Remove extractor field from Crawl model and fix tests

- Remove extractor field from Crawl model (moved to config dict) - Update migration 0002_drop_seed_model to not add extractor - Update archivebox_add.py to use config['PARSER'] instead - Update admin.py recrawl to not pass extractor - Update jsonl.py serialization to not include extractor - Update test schema SCHEMA_0_8 to not include extractor - Set default timeout to 60s for test commands
2026-04-05 15:27:53 +10:00 · 2025-12-27 01:49:09 +00:00
parent ae2ab5b273
commit c3acadd528
6 changed files with 63 additions and 119 deletions
--- a/archivebox/crawls/admin.py
+++ b/archivebox/crawls/admin.py
@@ -233,7 +233,6 @@ class CrawlAdmin(ConfigEditorMixin, BaseModelAdmin):

        new_crawl = Crawl.objects.create(
            urls=obj.urls,
-            extractor=obj.extractor,
            max_depth=obj.max_depth,
            tags_str=obj.tags_str,
            config=obj.config,
--- a/archivebox/crawls/migrations/0002_drop_seed_model.py
+++ b/archivebox/crawls/migrations/0002_drop_seed_model.py
@@ -20,11 +20,6 @@ class Migration(migrations.Migration):
            model_name='crawl',
            name='seed',
        ),
-        migrations.AddField(
-            model_name='crawl',
-            name='extractor',
-            field=models.CharField(default='auto', help_text='Parser for reading URLs (auto, html, json, rss, etc)', max_length=32),
-        ),
        migrations.AlterField(
            model_name='crawl',
            name='created_by',
--- a/archivebox/crawls/models.py
+++ b/archivebox/crawls/models.py
@@ -61,7 +61,6 @@ class Crawl(ModelWithOutputDir, ModelWithConfig, ModelWithHealthStats, ModelWith
    modified_at = models.DateTimeField(auto_now=True)
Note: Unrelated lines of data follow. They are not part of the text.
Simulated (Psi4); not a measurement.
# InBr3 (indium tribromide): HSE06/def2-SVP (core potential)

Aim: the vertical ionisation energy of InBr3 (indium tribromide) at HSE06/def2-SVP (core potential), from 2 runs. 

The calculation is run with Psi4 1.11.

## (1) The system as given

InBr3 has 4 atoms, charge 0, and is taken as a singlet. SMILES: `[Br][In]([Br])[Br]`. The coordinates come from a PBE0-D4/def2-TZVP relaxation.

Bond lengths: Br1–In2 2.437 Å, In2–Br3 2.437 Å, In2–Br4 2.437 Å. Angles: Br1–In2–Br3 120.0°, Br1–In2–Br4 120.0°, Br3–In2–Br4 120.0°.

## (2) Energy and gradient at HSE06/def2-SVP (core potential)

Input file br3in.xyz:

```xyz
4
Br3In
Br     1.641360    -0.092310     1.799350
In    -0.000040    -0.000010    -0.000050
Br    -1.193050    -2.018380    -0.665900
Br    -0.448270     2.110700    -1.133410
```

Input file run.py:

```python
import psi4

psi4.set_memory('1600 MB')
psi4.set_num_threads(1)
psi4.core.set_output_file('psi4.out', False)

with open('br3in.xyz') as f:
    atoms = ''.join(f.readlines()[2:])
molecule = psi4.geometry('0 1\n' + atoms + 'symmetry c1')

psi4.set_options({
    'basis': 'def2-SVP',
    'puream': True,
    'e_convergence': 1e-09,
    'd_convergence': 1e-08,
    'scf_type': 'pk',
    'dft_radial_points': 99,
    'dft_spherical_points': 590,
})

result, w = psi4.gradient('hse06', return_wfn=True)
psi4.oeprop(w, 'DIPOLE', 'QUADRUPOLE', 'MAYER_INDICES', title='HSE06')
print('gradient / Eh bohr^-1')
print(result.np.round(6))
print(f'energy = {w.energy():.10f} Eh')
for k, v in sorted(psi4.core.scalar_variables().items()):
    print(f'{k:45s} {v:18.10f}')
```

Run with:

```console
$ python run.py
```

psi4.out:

    urls = models.TextField(blank=False, null=False, help_text='Newline-separated list of URLs to crawl')
-    extractor = models.CharField(default='auto', max_length=32, help_text='Parser for reading URLs (auto, html, json, rss, etc)')
    config = models.JSONField(default=dict)
    max_depth = models.PositiveSmallIntegerField(default=0, validators=[MinValueValidator(0), MaxValueValidator(4)])
    tags_str = models.CharField(max_length=1024, blank=True, null=False, default='')